You may have seen the phrase “climate grief” making the rounds in the media this year. It’s a more intense version of “climate anxiety” or “eco-anxiety,” a condition reported in The New York Times back in 2008, where people express feeling helpless against the scientific consensus of climate change and its effects. For some, the forecasted “climate change catastrophe” has taken a quantifiable toll on their mental health.
Meanwhile, others are experiencing, you could say, the opposite effect. There is a less reported, climate change-adjacent phenomenon occurring that’s actually causing people to jump into action — not to curb greenhouse gases, protest pipelines or lobby politicians, but to travel.

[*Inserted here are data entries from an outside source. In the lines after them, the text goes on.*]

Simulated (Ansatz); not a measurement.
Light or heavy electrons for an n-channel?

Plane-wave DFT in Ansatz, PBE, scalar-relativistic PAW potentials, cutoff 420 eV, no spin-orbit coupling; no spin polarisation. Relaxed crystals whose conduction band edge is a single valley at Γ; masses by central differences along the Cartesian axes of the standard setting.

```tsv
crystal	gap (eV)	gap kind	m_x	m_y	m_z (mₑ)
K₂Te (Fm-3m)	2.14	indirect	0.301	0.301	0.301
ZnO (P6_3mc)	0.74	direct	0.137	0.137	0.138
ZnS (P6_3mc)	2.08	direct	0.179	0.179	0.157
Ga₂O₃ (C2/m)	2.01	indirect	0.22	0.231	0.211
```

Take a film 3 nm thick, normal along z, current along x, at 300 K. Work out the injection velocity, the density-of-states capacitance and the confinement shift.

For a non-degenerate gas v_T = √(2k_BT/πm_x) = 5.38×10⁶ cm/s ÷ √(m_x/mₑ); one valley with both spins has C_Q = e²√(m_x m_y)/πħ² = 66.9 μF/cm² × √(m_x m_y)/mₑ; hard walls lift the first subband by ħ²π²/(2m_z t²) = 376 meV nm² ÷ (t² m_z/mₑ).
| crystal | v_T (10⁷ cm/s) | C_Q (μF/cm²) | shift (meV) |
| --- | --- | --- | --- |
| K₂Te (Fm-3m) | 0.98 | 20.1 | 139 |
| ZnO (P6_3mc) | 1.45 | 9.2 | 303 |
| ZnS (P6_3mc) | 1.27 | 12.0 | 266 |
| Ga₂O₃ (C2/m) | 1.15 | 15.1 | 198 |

You could call it “climate-change porn,” or “disaster capitalism” or “last chance tourism.” Whatever the term, what we’re talking about here is a trend wherein travelers use the global crisis as the impetus to visit sites that may rapidly change in their lifetimes (like glaciers) and to access places that were once off limits or inaccessible for tourists (like the Northwest Passage). It’s part misguided exploration, part morbid Instagram fodder, but it doesn’t look like it’s slowing anytime soon.
Looking at the trend as a whole, there are at least three types of climate-change tourism that stand out. Below, we take a look at them, taking place from Alaska to Italy to the Arctic Ocean.
The Make-Believe Explorer, Arctic Ocean
One of the most prominent examples of this trend goes back to 2016 when Crystal Serenity became the largest luxury cruise ship to traverse the Northwest Passage. The cruise made headlines because, up until that point, ice made the Atlantic-to-Pacific Ocean route impossible to pass for ships of that kind. Now, climate change has melted the area enough for ships to sail during the summer. At the time, The Washington Post called it “a journey that will mark the first case of mega-scale tourism in one of [the] last virtually untouched landscapes left in the world.” But the more enlightening descriptions come from Crystal Cruises itself. In a press release in 2016, the company writes that the region is “so remote that it was only first transited in 1906, and on only a handful of occasions since then.” The escort ship, it was noted, was the RRS Ernest Shackleton, named after the famous polar explorer.
In other words, part of the selling point — tickets started around $22K and went into the six figures — was that guests would feel like Shackleton, or more appropriately Roald Amundsen, who completed the aforementioned inaugural passage. (Certainly not like Sir John Franklin who led a crew in 1845 who all disappeared.) Of course, that’s hogwash. This is a fantasy to be bought at a high price, not a feat worthy of mentioning in the same breath as these explorers. But Crystal isn’t alone. Northwest Passage cruises are now offered by many other companies with similar marketing copy; Polar Cruises writes that its trip allows you to discover the area “just as the world’s greatest polar explorers once did,” while Ponant writes that you will cross “in the wake of Explorers.”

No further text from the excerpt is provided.